NO 'HUMAN RIGHTS' FOR 'NAZIS'

 

Young Poles attacked
for giving the salute


 

Polish coalition under fire after Nazi salute
Reuters Friday, 1 December 2006

By NATALIA REITER

WARSAW — Human rights groups called on Friday for the youth wing of one of Poland's ruling coalition parties to be banned after a newspaper published photographs of a group giving Nazi salutes.

Daily newspaper Dziennik showed stills of an amateur video of what it said were members of the All-Poland Youth, a wing of the nationalist League of Polish Families, raising their arms in a Nazi salute around burning Swastika torches.

The youth group said the social gathering in the southern Polish city of Zabrze in 2004 was not organized by its members and had no connection to their organization.

The founder of the youth group is Roman Giertych, the deputy prime
minister and education minister.

Polish Prime Minister Jaroslaw Kaczynski told reporters on Wednesday the incident was "a scandal" and said such behavior could not be accepted in a country "where millions were killed by Hitler's Nazi regime."

The prosecutors office in Zabrze is investigating the case. Under Polish law, the promotion of fascism is a crime which can carry up to two years in prison.
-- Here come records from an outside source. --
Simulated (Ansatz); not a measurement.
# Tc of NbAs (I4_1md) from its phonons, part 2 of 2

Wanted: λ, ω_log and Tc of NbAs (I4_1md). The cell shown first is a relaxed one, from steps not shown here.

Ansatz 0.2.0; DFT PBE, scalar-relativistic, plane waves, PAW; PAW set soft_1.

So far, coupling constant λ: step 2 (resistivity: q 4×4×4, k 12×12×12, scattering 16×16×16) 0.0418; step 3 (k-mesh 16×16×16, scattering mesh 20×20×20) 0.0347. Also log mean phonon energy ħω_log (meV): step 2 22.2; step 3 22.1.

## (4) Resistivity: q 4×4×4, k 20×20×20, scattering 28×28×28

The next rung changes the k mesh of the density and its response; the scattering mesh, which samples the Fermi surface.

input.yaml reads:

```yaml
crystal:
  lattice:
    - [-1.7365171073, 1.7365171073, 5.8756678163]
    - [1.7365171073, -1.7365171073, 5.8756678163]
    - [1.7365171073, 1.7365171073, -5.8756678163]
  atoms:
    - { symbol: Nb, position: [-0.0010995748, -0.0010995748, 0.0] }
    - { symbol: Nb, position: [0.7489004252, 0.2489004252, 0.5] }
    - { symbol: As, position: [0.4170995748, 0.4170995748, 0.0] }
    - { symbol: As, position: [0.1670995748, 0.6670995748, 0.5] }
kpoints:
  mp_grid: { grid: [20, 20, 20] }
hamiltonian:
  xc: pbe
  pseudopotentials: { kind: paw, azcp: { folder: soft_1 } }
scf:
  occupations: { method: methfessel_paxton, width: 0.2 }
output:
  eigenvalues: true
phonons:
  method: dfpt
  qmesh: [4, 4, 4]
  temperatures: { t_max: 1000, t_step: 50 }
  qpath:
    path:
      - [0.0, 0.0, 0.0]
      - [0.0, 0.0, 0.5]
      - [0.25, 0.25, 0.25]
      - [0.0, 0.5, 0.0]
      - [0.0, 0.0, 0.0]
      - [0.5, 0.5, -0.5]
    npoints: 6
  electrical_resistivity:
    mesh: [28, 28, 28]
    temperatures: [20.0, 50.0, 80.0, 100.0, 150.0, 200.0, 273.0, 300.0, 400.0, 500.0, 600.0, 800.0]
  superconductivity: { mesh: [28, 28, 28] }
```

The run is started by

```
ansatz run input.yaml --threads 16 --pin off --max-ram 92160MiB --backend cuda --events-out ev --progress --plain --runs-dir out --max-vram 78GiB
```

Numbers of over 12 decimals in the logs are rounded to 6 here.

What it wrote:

Opposition parties and human rights groups said they intended to file a request to a court to ban the youth group and called on the government to dismiss Giertych.

"This organization is promoting fascism ... We will request it is outlawed," said Katarzyna Piekarska, a member of the leftist Democratic Left Alliance. "It is a scandal that (Roman) Giertych is in charge of educating our youth."

Since joining a coalition with the League of Polish Families and the leftist Self-Defense Party in May, the ruling conservative Law and Justice Party has been criticized for turning a blind eye to racism in the ex-Communist EU member.

The European parliament condemned the League this year as one of the culprits behind a "rise in racist, xenophobic, anti-semitic and homophobic intolerance" in Poland.

The roots of the All-Poland Youth go back to the 1920s when the group had a strongly anti-Semitic and nationalist program, actively discriminating against Poland's Jewish community, which was then the largest in the world.

All-Poland Youth members attacked Jewish students and campaigned for them to be banned from attending public universities. Giertych reactivated the organization in 1989.